The Johannesburg inner city might be running out of space for conventional housing development, but the space to grow vegetables to feed the city’s citizens is certainly not in short supply.

In fact, as long as there are rooftops there will always be space in the inner city to establish high-yielding food gardens and tackle food insecurity challenges facing Johannesburg head-on.

This was proved on Friday October 14 when the City of Johannesburg’s Member of Mayoral Committee for Health and Social Development, Dr Mpho Phalatse, launched an innovative method to grow vegetables – ahead of the 2016 World Food Day. On Sunday October 16 the international community celebrated World Food Day in recognition of the date in 1945 when the United Nations’ Food and Agriculture Organisation was founded. This year’s theme was: “Climate Change – The Climate is Changing”.

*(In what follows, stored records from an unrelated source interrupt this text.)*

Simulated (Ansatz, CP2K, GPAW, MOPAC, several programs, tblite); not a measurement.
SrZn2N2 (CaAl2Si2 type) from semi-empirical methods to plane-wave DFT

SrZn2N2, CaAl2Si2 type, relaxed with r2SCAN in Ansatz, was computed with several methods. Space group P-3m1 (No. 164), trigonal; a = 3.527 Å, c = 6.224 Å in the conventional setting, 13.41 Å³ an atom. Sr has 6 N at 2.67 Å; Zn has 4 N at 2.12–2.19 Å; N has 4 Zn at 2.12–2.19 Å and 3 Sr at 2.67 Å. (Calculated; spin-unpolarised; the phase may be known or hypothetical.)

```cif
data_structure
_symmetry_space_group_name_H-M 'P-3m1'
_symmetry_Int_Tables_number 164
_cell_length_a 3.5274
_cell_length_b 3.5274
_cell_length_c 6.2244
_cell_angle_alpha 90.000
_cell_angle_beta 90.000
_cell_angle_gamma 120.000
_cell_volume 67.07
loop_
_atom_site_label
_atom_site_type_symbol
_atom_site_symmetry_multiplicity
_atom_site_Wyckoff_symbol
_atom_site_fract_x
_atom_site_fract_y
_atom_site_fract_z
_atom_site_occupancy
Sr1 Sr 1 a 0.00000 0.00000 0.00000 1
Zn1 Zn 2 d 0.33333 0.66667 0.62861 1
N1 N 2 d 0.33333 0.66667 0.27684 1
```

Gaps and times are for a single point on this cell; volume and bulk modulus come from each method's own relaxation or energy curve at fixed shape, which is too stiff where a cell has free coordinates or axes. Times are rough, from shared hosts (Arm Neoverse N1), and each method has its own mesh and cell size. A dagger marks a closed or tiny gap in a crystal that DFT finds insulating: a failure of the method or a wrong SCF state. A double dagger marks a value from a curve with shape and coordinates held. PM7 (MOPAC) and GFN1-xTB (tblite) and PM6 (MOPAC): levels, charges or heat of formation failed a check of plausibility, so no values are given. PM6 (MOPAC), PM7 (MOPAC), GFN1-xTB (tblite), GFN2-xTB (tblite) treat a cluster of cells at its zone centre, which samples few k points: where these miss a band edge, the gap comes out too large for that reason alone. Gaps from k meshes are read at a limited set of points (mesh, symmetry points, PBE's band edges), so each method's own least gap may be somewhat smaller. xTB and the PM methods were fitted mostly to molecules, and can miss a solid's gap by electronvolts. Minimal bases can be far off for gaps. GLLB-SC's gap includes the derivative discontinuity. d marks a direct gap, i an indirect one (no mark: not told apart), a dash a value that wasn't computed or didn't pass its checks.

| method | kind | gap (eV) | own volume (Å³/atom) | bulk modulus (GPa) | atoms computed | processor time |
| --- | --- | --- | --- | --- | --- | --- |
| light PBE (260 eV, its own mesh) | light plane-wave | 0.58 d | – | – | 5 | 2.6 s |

The Kotze Rooftop Garden launched by MMC Phalatse in Hillbrow in the City’s Region F uses the hydroponic method to grow vegetables. A subset of hydroculture, the method uses mineral nutrient solutions – in water but not in soil. The method provides high yields within a short growing cycle. It also conserves water and adapts better to climate change.

MMC Phalatse said the City embarked on the hydroponic farming method in response to food insecurity and climate change challenges in Johannesburg.

“This method uses little recycled water. The growth cycle is shorter than the conventional method. It also does not depend on seasons. This means that plants can be grown continuously throughout the year,” Cllr Phalatse said.

“With the growing high demand for food globally, the trend has moved towards everyone growing their own food. However, in view of changing climate patterns, our agricultural methods must also change.

“Our environment is changing because gases emitted in the atmosphere form a blanket layer around the Earth. Because of the heat trapped by the layer, we get exposed to extreme temperatures on Earth. These changes affect agriculture, which ultimately impact on nutritional quality. So, on the one hand, we have these challenges and on the other, we are facing a growing demand for food security. We are also facing space challenges, particularly in urban settlements,” Cllr Phalatse said.

Hydroponic farming training facilitator and Ubuntu Business founder Gary Smith said his organisation focused on two main issues: unemployment and food insecurity.

“We teach and empower entrepreneurs to start and grow profitable and sustainable businesses. Working with the City of Johannesburg and other strategic partners, we set up a pilot project through which we hope to build a network of inner city rooftop vegetable cultivators,” Smith said

Through food gardening projects, residents are trained on entrepreneurship and agriculture fundamentals.

“We recruited a team of 22 beneficiaries in Region F and took them through a six-month training programme in which we focused on operations, marketing and finance to help set up viable farming enterprises,” Smith said.

One of the beneficiaries, Catherine Khambule, said her team had so far produced more than 800kg of vegetables, which it either sold or donated to needy individuals or organisations.

“I decided to venture into farming because agriculture is the highest provider of food. Without farming, the human race cannot survive. Hydroponic farming is the ultimate solution,” she said.